This is an archive of the discontinued Mercurial Phabricator instance.

transaction: only keep file names in-memory for journal [WIP]
AbandonedPublic

Authored by joerg.sonnenberger on Oct 21 2020, 5:45 PM.

Details

Reviewers
indygreg
Group Reviewers
hg-reviewers
Summary

The offsets are normally only used during rollback and can be read back
from disk in that case. The exception is currently the migration from
inline to non-inline revlog. The current iteration scans the on-disk
journal and computes the last revision based on that.

Diff Detail

Repository
rHG Mercurial
Branch
default
Lint
No Linters Available
Unit
No Unit Test Coverage

Event Timeline

I admit that I don't know this code well at all. Maybe the offsets are there to protect against concurrent operations? I suppose that can only happen with bad locking (such as NFS), but maybe that's still what they're for?

My understanding of the transaction processing is that we keep track of all files modified. For each file, we remember the old size. When we have to rollback the transaction, we iterate over that list and truncate it at that point. Now this part works as before, just that we don't keep the file name -> offset table in memory but read back the on-disk representation. I don't think this makes a performance difference either compared to everything else going on. There is one more user of the offsets and that's the logic in revlog for moving from inline data storage to separated data files. With the current patch, it would be O(n^2) worst case as it reparses the whole file.

joerg.sonnenberger abandoned this revision.Nov 7 2020, 1:09 PM

I'll cut this into smaller parts that are easier to review and decide on which steps are too far.

I was just attempting to read the transactions code as part of D9274.

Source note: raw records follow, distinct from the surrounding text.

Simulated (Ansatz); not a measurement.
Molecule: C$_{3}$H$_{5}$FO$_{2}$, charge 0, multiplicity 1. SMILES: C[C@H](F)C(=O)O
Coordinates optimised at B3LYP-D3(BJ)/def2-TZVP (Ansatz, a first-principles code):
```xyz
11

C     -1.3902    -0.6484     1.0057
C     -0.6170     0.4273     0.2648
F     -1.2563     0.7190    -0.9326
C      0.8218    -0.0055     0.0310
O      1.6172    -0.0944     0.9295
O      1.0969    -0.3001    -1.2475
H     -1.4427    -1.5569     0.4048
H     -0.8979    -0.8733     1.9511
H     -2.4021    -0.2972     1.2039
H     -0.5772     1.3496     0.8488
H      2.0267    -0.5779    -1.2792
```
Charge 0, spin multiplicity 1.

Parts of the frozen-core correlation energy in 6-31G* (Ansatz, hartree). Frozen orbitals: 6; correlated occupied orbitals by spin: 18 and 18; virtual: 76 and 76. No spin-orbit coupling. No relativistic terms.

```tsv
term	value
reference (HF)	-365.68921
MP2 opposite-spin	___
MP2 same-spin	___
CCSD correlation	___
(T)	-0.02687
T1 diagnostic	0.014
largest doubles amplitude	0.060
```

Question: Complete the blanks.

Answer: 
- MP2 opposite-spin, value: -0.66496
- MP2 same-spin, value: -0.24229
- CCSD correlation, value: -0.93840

I was skeptical of the need to maintain the in-memory copy of entries to the transaction journal files. It feels like something we shouldn't need to do and my kneejerk reaction is we should rip out this complexity and read from the file handle (as this patch does) instead. Although I would like to go diving into the history to find out why the in-memory copy exists as it may have been introduced for a good reason (performance?). Note that we do unlink the journal files a bit early in transaction commit/rollback code - earlier than I think is reasonable. And our low-level testing around these transaction primitives may be lacking. There be many dragons in this code...

Please proceed with rewriting this as smaller patches. And don't be scared to rename existing methods along the way to make things more clear. e.g. add() should probably be something like record_file_append(). Yes, we can use _ in function names now. And if we are changing the API of a function, I would prefer it be renamed at the same time to improve readability. You are already making an API break, so you might as well improve the name...